As the buzz spreads, some already seem convinced (and reassured) that integrating blockchain technology into the issuance of academic records (diplomas, affidavits, certificates, transcripts, etc.) will be an effective response to the legal and technological expectations and constraints of the education and training world.
And so I feel it is of the utmost urgency to clarify the advantages, disadvantages, and limitations of blockchain in digital certification.
First of all, blockchain is a technology. Like all technology, its role is to provide a concrete, serious solution to real challenges, one that can integrate (or adapt) the existing environments of the different users and their equipment, their way of operating, and their organization.

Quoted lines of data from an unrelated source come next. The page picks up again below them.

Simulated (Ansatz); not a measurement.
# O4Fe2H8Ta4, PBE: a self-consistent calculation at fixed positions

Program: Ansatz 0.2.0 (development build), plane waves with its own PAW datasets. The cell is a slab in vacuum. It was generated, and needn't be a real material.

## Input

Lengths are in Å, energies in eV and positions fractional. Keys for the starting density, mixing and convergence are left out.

Looking a little closer, blockchain is just technology that does something differently (decentralized) from the way certification authorities (already, and among others) have been doing it for years: guaranteeing data integrity and time-stamping.
But with blockchain, what about the authenticity of the issuer's identity? Who guarantees that? With anonymous identities (or pseudonyms, in the best of cases), blockchain cannot, by itself, satisfy this second essential aspect of the digital certification of documents that must be certified true. Without being able to guarantee the issuer's identity, new technology for time-stamping a document has very little value, since it must be verifiable.
And there is also the question of generating and saving all those documents. The idea that blockchain makes it possible to save all kinds of documents securely and independently is false. Blockchain is and will remain a simple record, where only the digital identity of a document (the ‘cryptographic hash’) is saved – not the document itself. Indeed, saving the document itself will be terribly time-consuming and costly (financially and in the carbon footprint). And so the question remains of how to manage the documents themselves (their issuance, use, backup, and sharing) – since their often personal data must be processed outside the blockchain environment. All it takes for an institution to be at odds with the regulations is for it to upload documents containing personal data (to a personal space) if it has not received prior consent from the students/ alumni.
Digging a little deeper, then, we can see that blockchain responds to only one of the many aspects of a document’s life cycle (and digital certification), and that there is no way it can be a complete and serious response, either to the needs of academic institutions and their graduates, or to GDPR standards for personal data processing.
As I said above, blockchain will remain a technology to be integrated into existing tools for solidifying a true relationship of trust among its users, for concepts of identity and integrity, and especially for guiding users in the use, handling, and traceability of their data.